What are Graph Databases useful for?

By David Mizell | June 01, 2016

Relational Databases are great. But…
Relational databases are great. After 40-some years of development and refinement, they are reliable, powerful and capable. They can hold huge amounts of data. Some of them can be updated thousands of times per second. If you want to query a relational database about sales, sales per product or sales per product per region, you’re in good shape. Any time you’re looking for information about some item, or sums or averages of many items of the same type of information, you’ll get the answer back quickly.

What are relational databases not good at? They fall down when you’re looking for relationships between data items, patterns of relationships or interactions between multiple data items. Let’s contrast two queries: first, suppose you wrote a query that amounted to:

show all the employees who work in our Houston store

A relational database would scan through the employees table, looking for matches to “Houston” in the “location” field in the table. You’d get the answer back in milliseconds. Now, instead, suppose you asked:

show all of the employees whose management chain includes the person who taught their new-hire-orientation class

The employee’s date-of-hire might be a field in the same employees table, but the new-hire-orientation class rosters are probably in another table. So the query has to take every employee and search against the class rosters to find which new-hire-orientation class they attended. Let’s assume that this points us to the instructor of that class. Now we have to do a really elaborate search. Is that orientation instructor the employee’s supervisor? No? Well, is the orientation instructor that person’s supervisor? And on and on we crawl up the employee’s management chain. Either of two things will happen: The relational database would take minutes, even hours, to get all the answers – or the database system will run out of resources and fail to return any answers. Graph databases, on the other hand, can return answers to this second query in milliseconds. Because they are built to search through graphs, they can traverse up through a management chain many times faster than a relational database could – if it succeeded at all.

You might infer that, since SPARQL looks a lot like SQL, it can probably handle a lot of the same types of queries that relational databases are good at. You’d be right. The graph database might not be as fast, but it’ll do OK. But it really shines on those complex queries that the relational database can’t handle well, if at all.
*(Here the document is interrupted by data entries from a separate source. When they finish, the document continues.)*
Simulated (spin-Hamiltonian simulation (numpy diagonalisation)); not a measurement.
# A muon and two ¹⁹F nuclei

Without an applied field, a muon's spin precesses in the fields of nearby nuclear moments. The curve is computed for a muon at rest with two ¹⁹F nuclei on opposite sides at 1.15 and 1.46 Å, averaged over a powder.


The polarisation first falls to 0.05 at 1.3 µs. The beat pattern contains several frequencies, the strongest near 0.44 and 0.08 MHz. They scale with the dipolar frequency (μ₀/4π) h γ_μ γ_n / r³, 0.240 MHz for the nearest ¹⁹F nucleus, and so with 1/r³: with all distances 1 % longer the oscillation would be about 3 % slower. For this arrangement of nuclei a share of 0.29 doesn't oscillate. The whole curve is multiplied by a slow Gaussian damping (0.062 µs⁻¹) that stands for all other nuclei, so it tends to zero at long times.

Applications that make good use of a graph database
What kinds of applications can make good use of a graph database? Applications where it’s useful to find patterns of relationships between data items. This is not every database application – it’s no accident that relational databases are so popular – but there are many significant graph applications which cannot be analyzed accurately and efficiently via relational databases:

In many intelligence and law enforcement applications, it’s important to look for a pattern of events. Any one of the events may look innocuous, but the view of all of them together, and how they are directly or indirectly related to each other, is ominous. Chief Bad Guy sends an email to Bad Guy A, makes a phone call to Bad Guy B and sends a courier message to Bad Financier. Bad Guy A takes a train to Berlin. Bad Guy B takes a flight to Berlin. Bad Financier wires money to Bad Guy C. Bad Guy C lives in Berlin. Bad Guys A and B take a flight from Berlin to Atlanta.

Similarly, investment banks guarding against insider trading have to look for a suspicious pattern of actions, not necessarily any single action. Investment Banker A gets insider information about Stock S. Banker A sends email to Joe IT, an information technologist at the same bank. Joe IT phones Banker A. At close of business, Banker A and Joe IT badge out within seconds of each other. That night, Joe IT makes a purchase of Stock S.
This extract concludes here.